Contains Spoilers for The Drama
Weddings are built on the promise of accepting someone completely until death do us part. A24’s film “The Drama” questions whether that promise is realistic.
The Kristoffer Borgli-directed film, starring Zendaya as Emma and Robert Pattinson as Charlie, is a controversial take on how love collides with difficult moral truths. Vulture titled it, “A dark-hearted, cringe-inducing romantic comedy with a sterile sheen.”
The storyline took your typical rom-com and added an all-American morbid twist.
When the bride drunkenly indulges in dark gossip, she is asked: “What is the worst thing you’ve done?” Emma admits to once planning a school shooting but backed out at the last minute.
From this moment, Charlie begins to privately ruminate on the moral implications of marrying someone with such a dark past. He argues, “Imagine how many people must have thought about it, though? It could be anyone.”
The film does a great job of displaying how violent ideation is common. It has become so common that it’s a trend in some communities, like on the internet and in chat rooms.
Overthinking led Charlie to miss so many details, like the racial bias shown towards Emma for being African American. She’s perceived as angry and violent, but throughout the film, she seemed to just crave normalcy. Emma consistently showed patience, grace, and humor, yet her rehabilitation was dismissed simply due to her skin color.

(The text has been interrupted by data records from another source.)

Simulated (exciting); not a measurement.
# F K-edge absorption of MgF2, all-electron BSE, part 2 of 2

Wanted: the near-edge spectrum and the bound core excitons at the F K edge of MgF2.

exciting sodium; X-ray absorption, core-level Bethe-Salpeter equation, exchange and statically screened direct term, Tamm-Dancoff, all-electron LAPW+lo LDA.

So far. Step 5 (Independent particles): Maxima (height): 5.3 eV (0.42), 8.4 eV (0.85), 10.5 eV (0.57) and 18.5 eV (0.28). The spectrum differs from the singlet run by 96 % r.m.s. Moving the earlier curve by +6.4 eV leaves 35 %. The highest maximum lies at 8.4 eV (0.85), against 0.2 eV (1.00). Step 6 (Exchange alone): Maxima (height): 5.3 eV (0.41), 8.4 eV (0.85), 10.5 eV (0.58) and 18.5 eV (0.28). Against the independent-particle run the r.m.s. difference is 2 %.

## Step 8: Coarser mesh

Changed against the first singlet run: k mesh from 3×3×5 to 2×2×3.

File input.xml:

The film centers on the groom’s process of realizing the bride has a muddy past; he isn’t sure she has fully cleansed. His mind becomes a tricky rival, leading him to take actions with consequences for everyone around him. The film lingers in that uneasy space between love and resentment, where connection becomes tense, unpredictable, and quietly devastating.
A single past thought can feel almost as heavy as an action. Even though she abandoned the plan and changed her life, the ideation sticks psychologically like showing up in nightmares, in how others project fear onto her, and in the way her fiancé starts to reinterpret everything about her through that lens.
This was a fresh take on how much you could lose yourself in trying so hard to understand your partner. The loss of the perception that we have created of someone is harder than accepting the reality of who is standing in front of us.
The original score by the acclaimed composer Daniel Pemberton heightens the underlying tension that both characters try to suppress. When the background music suddenly stopped, the silence felt suffocating, as if it knocked the air out of the scene.
The Drama was rated 7.5 on IMDb, while Rotten Tomatoes gave it a 77% on its Tomatometer.
The conversation surrounding the film included just how much we should know about the person we are dedicating our lives to. During the world premiere, A24 approached the stars to ask them just that.
“It’s impossible to know everything about someone … but it’s important to feel understood by your partner,” Zendaya said.
The Drama delivered exactly what the title called for. An issue blown out of proportion based on the theatrics of being human. While the film engages with topics like gun violence, it creates space for commentary on taboo subjects, particularly violent ideation.